My wife and I saw Spider-Man: Far From Home yesterday. It was good (although for this movie-goer’s money, not as good as Spider-Man: Homecoming), but the problem I had with it wasn’t so much the movie as the theatre itself.
Jackie can’t watch 3D movies. They play with her head too much. So I’ve long known that if we’re going to watch a movie in a theatre, it can’t be in 3D (as much as any forced, computer-generated “3D” these days is actually really 3D or worth anyone’s time, but that’s for another post). But when I was booking our tickets for this movie, all I saw on the screen time was a little Screen-X logo, so all seemed well.
As we live in a big city, every couple of years, a new kind of movie-going experience is offered by the big theatre chain, Cineplex. Presumably in order to entice people out of their living rooms–with their AppleTV, Netflix, HBO, Amazon Prime, and myriad other streaming options that give people more things to watch in the comfort of their own homes than ever before–theatres are upping their game to lure people to keep coming out to catch movies on a big screen. Everything from more comfortable seating, to seats that shake and shimmy with the action (with improved sound quality to boost), to reserved seats, to reserved luxury seats with at-seat wait staff to bring you food and (even alcoholic) drinks… the list goes on.

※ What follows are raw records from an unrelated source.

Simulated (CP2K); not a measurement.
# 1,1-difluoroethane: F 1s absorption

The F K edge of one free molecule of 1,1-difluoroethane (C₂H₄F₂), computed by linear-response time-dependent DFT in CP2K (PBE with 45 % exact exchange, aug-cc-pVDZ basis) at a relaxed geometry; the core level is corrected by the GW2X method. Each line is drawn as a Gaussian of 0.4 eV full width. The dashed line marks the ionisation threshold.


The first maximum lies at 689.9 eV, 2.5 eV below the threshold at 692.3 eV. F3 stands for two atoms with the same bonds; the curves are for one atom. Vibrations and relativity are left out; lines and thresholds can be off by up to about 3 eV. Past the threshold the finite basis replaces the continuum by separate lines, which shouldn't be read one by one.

Because we don’t go to movies that often, I admit I’m not exactly up-to-date on what the newest theatre bells-and-whistles offerings are. As such, I went ahead and bought our tickets for the Screen-X screening, knowing with total (ok, probably 98%) confidence that at least it wasn’t going to be in 3D. I assumed it was some bigger screen, or maybe a screen that was a bit curved, or whatever. It was clearly something different, because it was an extra dollar or two per ticket. But hey, we don’t see movies enough, the babysitter’s booked, screw the extra cost what whatever this new thing is, I’m buying in.
And we got there early and had good seats and everything was fine.
Um… until the commercials and previews were done.
That’s when the screen lit up and so did the left and right walls. We were surrounded by a promotional video that wrapped from the left wall, through the front screen, to the right wall, that showed off exactly what kind of theatre environment we were in. This, it became instantly clear to me, was Screen-X.
And Jackie said, “Uh-oh.”
And in my head, I did, too.
Because that’s when they showed a three-wall image of spheres… planets, maybe?… that the camera then began to twist through. And my stomach, which isn’t bothered by real world motion but has at times shown itself to be prone to being affected by convincing enough video game motion–I was sick to my stomach when playing an early LAN party game after hours at work, in which each player had a first-person view of a character who chased down the others in an arena complex to kill them with various types of crazy weapons, and I finished the first Portal game on my PC at home despite a lot of queasiness from the crazily twisting physics of that game (side note: I threw up in a garbage bin but kept playing the game at work, and ate a ton of candied ginger while playing Portal, because I’m a goddamn champ)–but yes, sure enough, my stomach was doing some gradual lurching with the visuals we were surrounded by.
I had Jackie do a time check at that point, almost as much for me as her, reminding her that theatre policy is that if you bail on a movie within 15 minutes of it starting, you can get your money back for the tickets. If we were going to pull the plug on this perhaps terrible, if sincerely well intended, Screen-X booking, we needed to do it soon.
Then the movie started and…
Nothing happened.
I mean… some things happened, but not what we were afraid of throwing up from concerned about.
If Far From Home was any indication, all that Screen-X does, despite its briefly mindfuck promo, is that there are some times during the movie where the walls light up and show an extension of the left and right sides of what you’re seeing on the screen. The opening scene, for instance, is a vehicle rolling through a street of a devastated town, and all that was offered on the left and right Screen-X’d walls was more of the building rubble you saw on the screen, following the vehicle as it moved.
Later in the movie, Spider-Man is on a rooftop (spoiler?), and the left and right walls of the theatre showed extensions of the building that was in the background of the shot.
There were long stretches–certainly the bulk of the movie–where the walls were just regular dark theatre walls.
Oh, and the times where the walls did light up and offer the extendo view of the sides of the main screen, they also weren’t as sharp. Movie screens are made to show crisp, clean, bright colours, and the images on walls were nowhere near that quality. So not only did they only offer (way) wider views of what’s on the sides of the screen, no action or characters or anything of any real interest, but also they didn’t do it nearly as well. There were even one or two moments on the rooftop where the shot would change angles again but the right wall was lagging and switched to the right image behind the left wall and main screen, which didn’t help my opinion of it.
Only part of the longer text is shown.